There may be enough new pressure on Senate Republicans to allow witnesses at President Trump’s impeachment trial, after the leak from a forthcoming book by former national security adviser John Bolton that contradicts what the White House has been telling the country.
Why it matters: This is a dramatic, 11th-hour inflection point for the trial, with an eyewitness rebuttal to Trump’s claim that he never tied the hold-up of Ukrainian aid to investigations into Joe Biden.
- GOP sources say the revelation could be enough to sway the four Republican senators needed for witnesses — especially since Sens. Mitt Romney of Utah and Susan Collins of Maine have already strongly signaled they’d vote for witnesses.
What happened: Bolton alleges in his book — “The Room Where It Happened,” out March 17 — that Trump explicitly told him “he wanted to continue freezing $391 million in security assistance to Ukraine until officials there helped with investigations into Democrats including the Bidens,” the N.Y. Times reported.
- Trump strongly denied Bolton’s claims on Twitter early today: “I NEVER told John Bolton that the aid to Ukraine was tied to investigations into Democrats, including the Bidens. … If John Bolton said this, it was only to sell a book.”
The state of play: Republican sources tell Axios that party leaders and the White House will still try to resist witnesses because, as one top aide put it, “there is a sense in the Senate that if one witness is allowed, the floodgates are open.”
- “If [Bolton] says stuff that implicates, say Mick [Mulvaney] or [Mike] Pompeo, then calls for them will intensify,” the aide said.
What we can expect Trump’s defense lawyers to say as they make their case at the trial, beginning at 1 p.m. today and continuing tomorrow:
- They’ll say Bolton’s account doesn’t change any key facts, and reiterate that the aid, which was only briefly paused, was released without the announcement of any investigations.
- They’ll emphasize that Ukrainian President Volodymyr Zelensky said there was no pressure, the call record shows no linkage between the two, and Zelensky got his meeting with Trump at the UN.

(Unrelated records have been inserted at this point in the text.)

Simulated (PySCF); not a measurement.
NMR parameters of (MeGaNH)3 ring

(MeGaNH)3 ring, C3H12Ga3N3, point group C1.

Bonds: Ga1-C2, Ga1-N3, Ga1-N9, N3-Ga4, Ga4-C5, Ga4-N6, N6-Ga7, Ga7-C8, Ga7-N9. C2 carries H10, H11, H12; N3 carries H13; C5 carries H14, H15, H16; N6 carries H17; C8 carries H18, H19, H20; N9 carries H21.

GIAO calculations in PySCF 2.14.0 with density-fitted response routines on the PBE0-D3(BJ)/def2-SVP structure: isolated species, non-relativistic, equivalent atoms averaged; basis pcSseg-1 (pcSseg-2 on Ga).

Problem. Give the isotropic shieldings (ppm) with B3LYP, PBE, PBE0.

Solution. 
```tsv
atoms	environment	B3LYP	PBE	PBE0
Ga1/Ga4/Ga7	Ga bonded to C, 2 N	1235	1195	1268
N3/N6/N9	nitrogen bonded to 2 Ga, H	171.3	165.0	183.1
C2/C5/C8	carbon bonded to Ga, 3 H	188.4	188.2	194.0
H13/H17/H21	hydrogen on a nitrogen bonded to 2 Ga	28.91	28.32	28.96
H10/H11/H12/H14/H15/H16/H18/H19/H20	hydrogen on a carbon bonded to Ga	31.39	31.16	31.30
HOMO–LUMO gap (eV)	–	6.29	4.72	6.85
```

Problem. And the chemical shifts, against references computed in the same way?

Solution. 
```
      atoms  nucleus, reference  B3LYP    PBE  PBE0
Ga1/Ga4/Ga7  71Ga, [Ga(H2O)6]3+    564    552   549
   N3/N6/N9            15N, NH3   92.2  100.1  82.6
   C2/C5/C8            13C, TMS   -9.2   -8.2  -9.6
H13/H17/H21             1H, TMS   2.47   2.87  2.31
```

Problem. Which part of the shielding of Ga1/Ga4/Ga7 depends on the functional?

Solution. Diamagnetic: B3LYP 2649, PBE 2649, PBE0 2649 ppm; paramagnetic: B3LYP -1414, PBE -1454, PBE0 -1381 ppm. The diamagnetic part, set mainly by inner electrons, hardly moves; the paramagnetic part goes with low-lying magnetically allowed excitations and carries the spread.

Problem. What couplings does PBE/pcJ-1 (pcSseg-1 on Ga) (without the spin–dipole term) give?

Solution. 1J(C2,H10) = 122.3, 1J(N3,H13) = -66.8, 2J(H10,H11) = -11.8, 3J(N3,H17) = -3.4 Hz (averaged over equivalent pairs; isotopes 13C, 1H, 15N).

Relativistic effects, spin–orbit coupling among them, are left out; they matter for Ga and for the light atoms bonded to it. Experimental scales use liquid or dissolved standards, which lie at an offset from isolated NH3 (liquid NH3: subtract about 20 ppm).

- They’ll also argue that Trump’s concerns about corruption in Ukraine were well-known: He questioned giving aid to the country for a number of reasons, just as he has done with other countries.
The intrigue: Bolton submitted the book to the White House on Dec. 30 for a standard prepublication security review for classified information.
- The Times notes: “The submission … may have given Mr. Trump’s aides and lawyers direct insight into what Mr. Bolton would say if he were called to testify.”
- “It also intensified concerns among some of his advisers that they needed to block Mr. Bolton from testifying.”
So, there’s the highlights. Here’s some analysis from Aaron Blake at WAPO:. “John Bolton’s bombshell gives the GOP a glimpse of its nightmare scenario”.
The nightmare scenario for the GOP is that they give Trump the quick and witness-free acquittal that he apparently desires, but then information like Bolton’s keeps coming out. Bolton now suggests Trump was indeed telling people privately that the withheld military aid was part of a quid pro quo — a quid pro quo that Ambassador to the European Union Gordon Sondland testified that he communicated to the Ukrainians. This is something Trump’s team has strenuously denied, including at the impeachment trial. What if Bolton isn’t the only person Trump told this to who might suddenly contradict them? However closely this has already been tied to Trump, it can always be tied more closely. Bolton’s upcoming book — slated for March 17 — is a great example of how the hastily assembled walls the Trump team have built around its defense can quickly crumble and, in some cases, already have.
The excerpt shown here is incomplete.